Retired Cuban leader Fidel Castro slammed President Barack Obama’s recent visit to the Caribbean island, warning his countrymen to beware of Washington’s sweet talk as both nations embark on a long and uncertain path toward improved relations.
In a long column published Monday in Granma, the newspaper of the Cuban communist party, the elder Mr. Castro decried Mr. Obama’s call to set aside the countries’ decades of animosity and look to a common future as neighbors.
“One assumes that each of us runs the risk of a heart attack hearing these words from a U.S. president,” Mr. Castro wrote, outlining a long list of grievances including the failed U.S.-backed 1961 Bay of Pigs invasion. “We don’t need the empire to gift us anything,” he added, touting his economically crippled country’s independence from foreign powers.

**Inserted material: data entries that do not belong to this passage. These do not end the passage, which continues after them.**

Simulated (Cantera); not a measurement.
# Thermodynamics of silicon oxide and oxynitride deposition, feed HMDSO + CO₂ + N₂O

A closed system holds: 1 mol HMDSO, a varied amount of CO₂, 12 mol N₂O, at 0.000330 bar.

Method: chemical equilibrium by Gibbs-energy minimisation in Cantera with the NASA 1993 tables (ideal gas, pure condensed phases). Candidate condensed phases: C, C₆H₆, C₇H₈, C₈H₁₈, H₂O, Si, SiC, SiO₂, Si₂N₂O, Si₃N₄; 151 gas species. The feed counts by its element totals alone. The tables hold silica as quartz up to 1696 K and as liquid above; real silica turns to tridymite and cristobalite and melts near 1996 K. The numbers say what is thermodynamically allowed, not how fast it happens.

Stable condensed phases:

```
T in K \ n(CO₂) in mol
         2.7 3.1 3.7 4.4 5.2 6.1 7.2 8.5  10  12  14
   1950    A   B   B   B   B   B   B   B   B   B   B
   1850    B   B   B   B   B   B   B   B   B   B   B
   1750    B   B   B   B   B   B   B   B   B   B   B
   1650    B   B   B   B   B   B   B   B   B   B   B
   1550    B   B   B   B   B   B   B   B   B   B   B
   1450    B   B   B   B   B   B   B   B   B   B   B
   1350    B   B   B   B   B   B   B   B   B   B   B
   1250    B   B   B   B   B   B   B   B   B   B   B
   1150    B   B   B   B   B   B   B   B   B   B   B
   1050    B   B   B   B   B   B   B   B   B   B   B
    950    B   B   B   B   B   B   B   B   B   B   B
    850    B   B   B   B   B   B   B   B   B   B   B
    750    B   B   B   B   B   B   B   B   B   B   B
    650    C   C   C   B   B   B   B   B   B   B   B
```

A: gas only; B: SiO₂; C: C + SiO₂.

Mr. Obama last week became the first U.S. head of state to visit Cuba in 88 years as part of a broader detente between the former Cold War enemies, a move U.S. officials hope will help spark social and economic reform in the communist country. In a speech during the visit, Mr. Obama called for change to meet the aspirations of Cuba’s youth.
During the three-day trip, Mr. Obama pointedly didn’t meet with the ailing 89-year-old former president, who rarely appears in public. But Mr. Castro’s occasional columns in state media, called “Fidel’s Reflections,” offer insight into his thoughts on the changes sweeping Cuba under his brother, Raúl Castro.
‘My modest suggestion is that he reflects and doesn’t try to develop theories about Cuban politics.’
—Fidel Castro on Barack Obama
Since officially taking over the presidency in 2008, Raúl Castro has flirted with subtle economic liberalization—allowing average Cubans to open businesses, own property and go on the Internet—moves that would have been unimaginable under the elder Mr. Castro, who cultivated his political career around his personal enmity with the neighbor across the Florida Straits.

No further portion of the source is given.